152

Case No. 1,887.

BRISCOE v. HINMAN.

[1 Deady, 588;3 10 Int. Rev. Rec. 53; 1 Chi. Leg. News. 377.]

District Court, D. Oregon.

June 25, 1869.

QUI TAM AND PENAL ACTIONS—UNLICENSED STEAMBOAT—ACTION AGAINST COLLECTOR—REQUISITES OF COMPLAINT.

1. In an action for a penalty given by statute the complaint must state that the act of omission by which it was incurred was done or omitted contrary to the statute.

[Distinguished in The Idaho. 29 Fed. 189. Cited in Fish v. Manning, 31 Fed. 341.]

[See Cloud v. Hewitt. Case No. 2,904; The Betsy, Id. 1,365; Barney v. Washington, Id. 1,033; Cross U. S., Id. 3,434.]

2. In an action for a penalty by a private person the complaint must allege the right of the plaintiff to sue therefor.

3. In an action against a collector of customs for the penalty given by section 24 of the steamboat act of 1852 (10 Stat. 71), it must appear from the complaint, with reasonable certainty as to time and place, that the vessel was engaged in carrying passengers while navigating the waters of the United States.

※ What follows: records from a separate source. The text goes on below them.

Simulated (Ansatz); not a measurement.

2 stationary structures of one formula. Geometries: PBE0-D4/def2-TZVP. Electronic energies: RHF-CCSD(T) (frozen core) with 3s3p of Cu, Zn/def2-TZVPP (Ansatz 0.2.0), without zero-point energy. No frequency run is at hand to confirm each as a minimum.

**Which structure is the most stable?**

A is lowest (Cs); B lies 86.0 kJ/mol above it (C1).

4. The allegations that a vessel was engaged in carrying passengers between January 1 and May 1, 1868, and that on certain trips such vessel carried goods or passengers, are bad for uncertainty.

[At law. Action by John Briscoe against Alanson Hinman to recover a penalty incurred under section 24 of the steamboat act of 1852 (10 Stat. 71). Defendant's demurrer to the complaint sustained.]

John H. Reed, for plaintiff.

Erasmus D. Shattuck, for defendant.

DEADY, District Judge. This action is brought to recover of the defendant, as collector of customs for the district of Oregon, fifteen penalties of $100 each.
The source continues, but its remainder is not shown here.